Computing leading and trailing sets for context-free grammar

TeoTN picture TeoTN · Feb 8, 2015 · Viewed 10.1k times · Source

I am seeking for a detailed algorithm describing how to generate leading and trailing sets for non-terminal symbols in context-free grammars.

I've found something like this: https://pl.scribd.com/doc/51358638/16/Operator-Precedence-Relations but I'm unsure about how it works. (See page 20)

Assume, that we have productions:

A -> YaZ | B

B -> b

then, it is said, that Leading(A) = {a}, Leading(A) = Leading(B) and Leading(B)={b}. And I have my doubts about this:

  1. Does it mean, that Leading(A) = {a, b} ? - I assume that in every step we do not replace the set already generated because of '=', but make sum of two sets.
  2. Does it mean, that Leading(B) is {b} or {a, b}? - Does the third rule mean, that we add Leading(B) to Leading(A) or that Leading(A) and Leading(B) are equivalent?

Answer

rici picture rici · Feb 8, 2015

Leading and Trailing are functions specific to generating an operator-precedence parser, which is only applicable if you have an operator precedence grammar. An operator precedence grammar is a special case of an operator grammar, and an operator grammar has the important property that no production has two consecutive non-terminals.

(An operator precedence grammar is, loosely speaking, an operator grammar which can be parsed with an operator precedence parser :-). But that's not important for now.)

Given an operator grammar, the function Leading (resp. Trailing) of a non-terminal produces the set of terminals which could be (recursively) the first (resp. last) terminal in some sentential form derived from that non-terminal.

Another possibly more intuitive definition is that a terminal is in the Leading set for a non-terminal if the terminal is "visible" from the beginning of a production. Non-terminals are "transparent", so a terminal could be visible either by looking through a leading non-terminal or by looking into a visible non-terminal.

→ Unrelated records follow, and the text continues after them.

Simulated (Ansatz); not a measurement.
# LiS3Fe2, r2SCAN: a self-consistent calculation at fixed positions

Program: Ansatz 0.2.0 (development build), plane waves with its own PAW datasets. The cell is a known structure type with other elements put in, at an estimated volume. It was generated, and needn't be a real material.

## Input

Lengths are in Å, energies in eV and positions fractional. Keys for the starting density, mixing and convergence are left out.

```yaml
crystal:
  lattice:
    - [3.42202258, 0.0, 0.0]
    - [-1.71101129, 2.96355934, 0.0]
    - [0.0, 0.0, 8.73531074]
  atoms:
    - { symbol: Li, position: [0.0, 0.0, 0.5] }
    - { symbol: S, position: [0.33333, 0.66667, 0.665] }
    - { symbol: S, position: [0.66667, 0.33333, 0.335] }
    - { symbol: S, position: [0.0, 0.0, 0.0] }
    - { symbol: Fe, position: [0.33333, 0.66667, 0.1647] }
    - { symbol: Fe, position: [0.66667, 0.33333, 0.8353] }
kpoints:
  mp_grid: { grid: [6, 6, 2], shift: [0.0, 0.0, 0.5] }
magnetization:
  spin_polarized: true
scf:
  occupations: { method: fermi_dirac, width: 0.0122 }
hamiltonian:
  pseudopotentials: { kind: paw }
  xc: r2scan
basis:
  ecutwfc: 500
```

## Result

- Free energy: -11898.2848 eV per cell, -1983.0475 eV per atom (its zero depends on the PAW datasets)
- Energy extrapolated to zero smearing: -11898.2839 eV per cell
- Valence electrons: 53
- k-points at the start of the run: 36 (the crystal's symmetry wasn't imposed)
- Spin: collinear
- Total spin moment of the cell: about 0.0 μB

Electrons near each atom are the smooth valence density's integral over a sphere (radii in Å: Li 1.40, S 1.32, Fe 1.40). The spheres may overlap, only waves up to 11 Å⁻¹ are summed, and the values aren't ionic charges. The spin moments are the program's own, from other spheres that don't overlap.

For example, a standard expression grammar (which is an operator grammar; no production has two consecutive non-terminals):

expr   -> factor '*' expr
expr   -> factor
factor -> term '+' factor
factor -> term
term   -> ID
term   -> '(' expr ')'

From term, ID and ( are visible from the beginning, and ID and ) are visible from the end. expr is not visible from either side, because it is hidden by terminals, so we don't need to consider it.

From factor, + is visible from both ends, and factor also inherits the Leading and Trailing sets of term because term is visible from both ends. (factor is also visible from the end in itself, but that cannot add anything new to the Trailing set.)

Finally, from expr, * is visible from both ends, and expr inherits from factor.

So we end up with:

Non-terminal            Leading             Trailing
expr                    *, +, ID, (         *, +, ID, )
factor                  +, ID, (            +, ID, )
term                    ID, (               ID, )

From that, we're going to construct precedence relations. Basically, if you find

nonterminal TERMINAL

in any production, then you add the precedence relations TRAIL ⋗ TERMINAL for every TRAIL in Trailing(nonterminal). Similarly, every occurrence of

TERMINAL nonterminal

generates the relationships TERMINAL ⋖ LEAD for every LEAD in Leading(nonterminal). And finally, if you find

TERMINAL1 TERMINAL2

or

TERMINAL1 nonterminal TERMINAL2

then you generate the relationship TERMINAL1 ·=· TERMINAL2.

Once you've generated all the precedence relationships, you look at every pair of terminals T, U. If at most one precedence relation holds -- that is, T ⋖ U, T ⋗ U, T ·=· U or there is no relationship from T to U -- then you have an operator precedence grammar. (There is no connection between T, U and U, T. Precedence relationships are not antisymmetric and it is unfortunate that they are traditionally spelled with symbols that look like numeric comparison.)